Books

Growth 365

Tomas Laurinavicius

ChaptersThe Onboarding Teardown

The Onboarding Teardown

Reverse-engineer their aha moment and nurture flow.

Every SaaS company builds two things nobody outside the building ever stress-tests: the exact run of screens between signup and the first real result, and the string of emails that fires once you go quiet after that. Both are public. You do not need their analytics dashboard. You need a working email address and the patience to let it sit for a few weeks.

What to do: Sign up for the competitor's product with a plus-addressed email, screenshot every screen to first value, mark every paywall the moment you hit it, then let the account go quiet for a week and log the emails that show up.
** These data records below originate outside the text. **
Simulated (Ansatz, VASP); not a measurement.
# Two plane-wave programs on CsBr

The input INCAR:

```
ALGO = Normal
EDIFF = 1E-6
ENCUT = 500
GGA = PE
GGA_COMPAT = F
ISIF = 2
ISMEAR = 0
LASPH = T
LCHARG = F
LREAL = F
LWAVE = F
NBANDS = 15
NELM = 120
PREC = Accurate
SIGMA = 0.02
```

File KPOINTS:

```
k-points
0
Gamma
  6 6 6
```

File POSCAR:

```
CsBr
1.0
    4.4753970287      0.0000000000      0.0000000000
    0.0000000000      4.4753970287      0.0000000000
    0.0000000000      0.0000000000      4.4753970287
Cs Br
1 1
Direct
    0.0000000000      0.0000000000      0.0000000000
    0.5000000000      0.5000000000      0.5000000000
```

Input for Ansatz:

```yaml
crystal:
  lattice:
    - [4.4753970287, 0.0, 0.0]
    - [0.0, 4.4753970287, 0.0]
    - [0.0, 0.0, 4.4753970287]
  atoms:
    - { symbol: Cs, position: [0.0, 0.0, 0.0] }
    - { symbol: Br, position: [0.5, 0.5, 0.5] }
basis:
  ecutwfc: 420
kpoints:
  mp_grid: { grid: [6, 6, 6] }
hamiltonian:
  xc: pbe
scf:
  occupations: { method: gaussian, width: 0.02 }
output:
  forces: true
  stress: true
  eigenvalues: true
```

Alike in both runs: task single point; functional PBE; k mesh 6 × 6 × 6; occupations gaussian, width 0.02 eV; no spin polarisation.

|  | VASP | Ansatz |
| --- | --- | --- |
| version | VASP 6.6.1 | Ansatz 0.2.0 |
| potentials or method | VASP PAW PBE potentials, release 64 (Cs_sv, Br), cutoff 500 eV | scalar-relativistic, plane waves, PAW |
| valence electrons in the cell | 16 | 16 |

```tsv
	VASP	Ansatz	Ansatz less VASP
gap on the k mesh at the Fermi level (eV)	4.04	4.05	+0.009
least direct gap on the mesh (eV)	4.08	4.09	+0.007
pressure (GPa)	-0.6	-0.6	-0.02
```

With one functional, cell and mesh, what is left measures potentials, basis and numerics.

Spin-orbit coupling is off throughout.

Why it works: The onboarding path is their live theory of what turns a signup into a customer. The drip sequence is their retention playbook, run against your own inbox for free.

Example: Airtable's July 2026 signup screen asks for nothing but a work email, no card, no plan picker, before it lets you in the door. Whatever gate they run, it is not sitting on this page. That single observation already tells you where they believe the trust has to be earned first.

Walk it through

I ran the public half of this against airtable.com in July 2026. Here is what came back. I did not create an account for this chapter. The two screens below are what anyone can capture without signing up. The rest of the play is exactly what you log once you do.

1. Screenshot the pricing page before you touch signup.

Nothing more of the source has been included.